How Do Generators Work? An Important Guide
If you own one, it’s probably bailed you out countless times, but have you ever wondered, “How do generators work?”
Imagine when the power goes out in your home or business because of extreme climatic events in your area. There’s nothing worse than navigating those stressful situations without electricity (or AC). Your generator can help keep you and your family as comfortable as possible in the face of deep freezes, heatwaves and hurricanes. That's true even if you can’t explain the difference between a watt and a volt.
Understanding how a generator works, however, can help you better understand the maintenance required to keep your backup power source reliable. And it’ll let you better address any issue that may arise.
This article will dive into the transformative technology behind generators. It will touch on the different parts inside your backup power source that keep it running. And it will explain how the power gets from your generator to your appliances in an efficient and safe way.
If you’ve ever wondered, “How do generators work?” read on, and we’ll explain it all.
How do generators work? The basics
Let’s start with the fundamentals. A generator literally generates electricity. Specifically, it takes mechanical energy,-- created by an object in motion and also known as kinetic energy -- and uses it to generate electric energy.
Why is this important? Well, usually you get your electricity from the electric grid, also called the power grid. The power grid is a network used to deliver individuals and families their electricity supply.
That network begins with energy production at a power station. Electricity might be produced by using water, oil, coal, natural gas, nuclear power, wind, or even the sun. In the case of a coal-fired power station, for example, coal is burned in a steam boiler to produce heat and, thus, steam. The steam moves a turbine. The turbine provides the mechanical energy that can be converted to electricity. How? It’s a process called electromagnetic induction, and we’ll get to that in just a bit.
First, how does that electricity get to your home? After the electricity is produced, a transformer can take the voltage of this electricity and increase it. As a result, more power can travel the long distance to far-off communities. When the electricity reaches those communities, another transformer can reduce the voltage, so it can be used in your home.
A series of transmission lines, electrical towers, and individual distribution lines provide a path for the electricity to reach us.
Electric grids are reliable. As we mentioned earlier, however, they sometimes fail. A hurricane, tornado, heatwave -- or one of many other extreme weather events -- can cause our power grid to fail.
What do we do then? Just wait in extreme heat, cold or a storm without electricity?
We wouldn’t advise it!
A mini power station for your home
An electric generator can avoid this uncomfortable situation. Backup power generators can be thought of as a mini power station for your home.
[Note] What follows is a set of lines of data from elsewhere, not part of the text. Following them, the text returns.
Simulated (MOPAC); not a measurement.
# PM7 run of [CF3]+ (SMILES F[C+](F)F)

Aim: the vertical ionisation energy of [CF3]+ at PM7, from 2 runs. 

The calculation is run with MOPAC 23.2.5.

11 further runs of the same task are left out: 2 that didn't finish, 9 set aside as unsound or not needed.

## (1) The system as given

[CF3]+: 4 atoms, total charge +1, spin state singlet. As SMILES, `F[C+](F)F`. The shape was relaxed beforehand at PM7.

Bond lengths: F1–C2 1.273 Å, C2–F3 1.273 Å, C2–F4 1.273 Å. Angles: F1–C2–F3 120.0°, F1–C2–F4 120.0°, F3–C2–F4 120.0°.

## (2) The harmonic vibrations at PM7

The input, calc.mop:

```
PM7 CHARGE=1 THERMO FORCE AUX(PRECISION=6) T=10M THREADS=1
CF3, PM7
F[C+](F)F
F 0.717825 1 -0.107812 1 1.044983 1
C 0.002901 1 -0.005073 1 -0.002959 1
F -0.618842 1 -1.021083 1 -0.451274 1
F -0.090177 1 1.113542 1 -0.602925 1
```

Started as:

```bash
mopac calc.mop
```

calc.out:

Just as a power station does, it takes kinetic energy and turns it into electricity. That small electric current might not be able to power your entire home like the grid. But, depending on how big your generator is, it can power enough to keep you and your family in comfort.
However, that still leaves us with our big question. How does a generator convert a movement, or kinetic energy, into electricity? That process is called electromagnetic induction, and we’re going to learn about it now.
How do generators work? A generator's parts
English scientist Michael Faraday is widely considered one of the most influential scientists in history. Albert Einstein -- you might have heard of him -- kept a picture of Faraday on his wall. One of Faraday’s great achievements came in 1831,when he discovered electromagnetic induction. The process works using two main parts.
One of those components is a copper wire tightly wound around a piece of metal. Together, they are called the armature. The other piece is a magnet.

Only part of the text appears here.